More VB.Net talk
Phil Webber: "Most of the angst I see regarding the lack of compatibility between "Classic" VB and VB.NET comes from people who have used VB not as a RAD tool, but rather to develop large, complex applications." - I had some interaction with Phil back in 1990, I believe. Back when I was writing agricultural accounting software! Phil helped me get through some cross language development issues. Pascal vs. C calling convention. At that time you could link libraries written in C with applications written in Basic. That was so darned nice! It's kind of like using .NET assemblies written in different languages today.
Anywho, Phil has an interesting take on the VB.Net vs. Classic VB porting issues.
True, how true...
Since my job has changed from desktop development to web development I can attest to the following quote being as true and anything I've EVER read.
"Running your application in the browser is like having your office in the elevator." - Alan Cooper
It seems like computing likes to take a step backwards every few years, then we come back to an acceptable level after years of tinkering. Like going from text based apps to the GUI. If you want to take a 2Ghz. machine and turn it back into a 8.66Mhz. desktop just write an application in a browser.

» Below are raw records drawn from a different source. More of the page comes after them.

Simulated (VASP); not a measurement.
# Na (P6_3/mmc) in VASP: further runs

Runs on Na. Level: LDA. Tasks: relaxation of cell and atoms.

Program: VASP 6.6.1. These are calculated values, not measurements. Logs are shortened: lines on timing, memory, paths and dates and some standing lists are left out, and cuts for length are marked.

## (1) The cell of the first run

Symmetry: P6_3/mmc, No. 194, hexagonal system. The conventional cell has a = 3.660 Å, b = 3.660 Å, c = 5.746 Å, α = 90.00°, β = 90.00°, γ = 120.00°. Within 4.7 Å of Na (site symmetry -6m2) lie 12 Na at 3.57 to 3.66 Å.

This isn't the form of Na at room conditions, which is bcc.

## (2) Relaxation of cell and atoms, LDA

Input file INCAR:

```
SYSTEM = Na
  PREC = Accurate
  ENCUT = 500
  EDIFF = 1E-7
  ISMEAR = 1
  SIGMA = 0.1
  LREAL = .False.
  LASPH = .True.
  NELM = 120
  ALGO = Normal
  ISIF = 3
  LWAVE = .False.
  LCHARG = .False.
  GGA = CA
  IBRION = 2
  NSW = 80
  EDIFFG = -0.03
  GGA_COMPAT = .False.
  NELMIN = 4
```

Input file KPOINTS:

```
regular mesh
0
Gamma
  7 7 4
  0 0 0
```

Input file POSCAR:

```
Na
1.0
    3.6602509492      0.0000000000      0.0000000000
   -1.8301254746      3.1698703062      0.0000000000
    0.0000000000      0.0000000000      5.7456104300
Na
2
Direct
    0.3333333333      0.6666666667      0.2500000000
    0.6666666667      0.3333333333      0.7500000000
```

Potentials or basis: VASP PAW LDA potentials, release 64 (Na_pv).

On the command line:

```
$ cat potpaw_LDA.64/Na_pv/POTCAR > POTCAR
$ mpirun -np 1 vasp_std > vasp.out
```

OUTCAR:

With flexibility comes tradeoffs, right?
I'm probably sounding overly negative, but don't take it like that. I'm new to this environment and I'm probably making a bunch of rookie mistakes.
Laughing my butt off!
Scripting News: "A year of Harvard blogging down the drain. Winer does the honorable thing and kills himself." - I just about fell outta my chair when I read that line. Dave, you crack me up!
I'm glad things worked out.
Time flies like fruit, fruit flies like bananas
Around this time last year: "We arrived home Saturday night around 10:00, hopped in bed got up this morning around 6:30 for church, zipped back home, had lunch, packed and now I'm in Seattle sitting at my desk getting a build started so I can work tomorrow. Long tiring weekend." - Little did I know at the time it would be my last trip to Seattle as a Microsoft employee. Reading that this morning made me a bit sad. It's very hard to explain that feeling. Most people will NEVER have the opportunity to work with the wonderful people I had the honor of working with over that ten year period. It was undoubtedly the most fulfilling time of my professional life. At this point I doubt I'll ever be able to experience that again. RC says I should write a book about those days; he's right, I should. Software in the late 80's and early 90's was so darned exciting. We didn't know if what we were working on was going to make it or not, but we were confident it would be KILLER software regardless of it's popularity. It was a time of intense competition. It made things interesting and exciting. We were constantly racing to be the best. Now things cookie-cutter. Most software comes from one place and where's the next KILLER application? Weird times IMHO.
I wish you could have experienced it.
Thank God for small favors!
K. Scott Allen's Blog [via Scoble]: "Although Bill Gates says it won’t happen, here are 10 things I’d like to see if Microsoft would acquire Disney" - It's a funny thought, that Top-10, but I for one would cry if that happened. Disney would really go down the toilet if Microsoft bought them. Could you imagine a Clippy character running around Disneyland, or even worse Microsoft Bob?
Microsoft can stick to what it does best, marketing software, leave family entertainment to someone else.
Speaking of Disney...
MSNBC: "Disney splits top posts; Eisner pulled as chair" - I used a Disney film on purpose yesterday. There was some good news yesterday on the Save Disney front, Michael Eisner was booted off the board. I'm convinced more than ever it was the right thing to do after hearing Eisner in an interview yesterday. He spoke about how right things were under his leadership, but he was speaking ONLY about the financial aspects. I know that's important but there is an entire class of people that expect MORE from Disney. We expect the Magic Kingdom, friendly faces and family atmosphere. I think that's been lost and it's more important to me than any one thing when I visit Disneyland. The last time we were there we were appalled by the lack of cleanliness and rude cast members. We wrote to the company and never heard back. Great PR fellas. Anywho, it's nice to see them try to right the ship.
Movie line of the week answer
Yesterday's movie line comes from my favorite Disney animated film. It's really hard to believe this movie is 13 years old, time just zips by doesn't it?
Our winner is non other than Da-Moose Da-Moo-ooose (from a song my girls love to sing), congratulations Moose! Thanks to everyone that visited.
The correct guess was...
See, you knew the answer, didn't ya?
Good questions for Movable Type users
Rodent Regatta: "I need to know some things. I've got projects to do and how they get done depends on the feature set of Movable Type 3.0." - I've been thinking about switching to Movable Type for quite some time, to be honest I just don't have the time to make the switch. The biggest question I have for the MT folks is why don't you support multiple backends? I'd like to use Postgres or Microsoft SQL Server.
Movie line of the week
Good morning movie liners.
This line is brought to you by the letters M and E, and the number 43.
Are you ready? Get set.... Go!
Plenty! Picture this... a rustic hunting lodge... my latest kill roasting over the fire... and my little wife, massaging my feet... while the little ones play on the floor with the dogs... we'll have six or seven.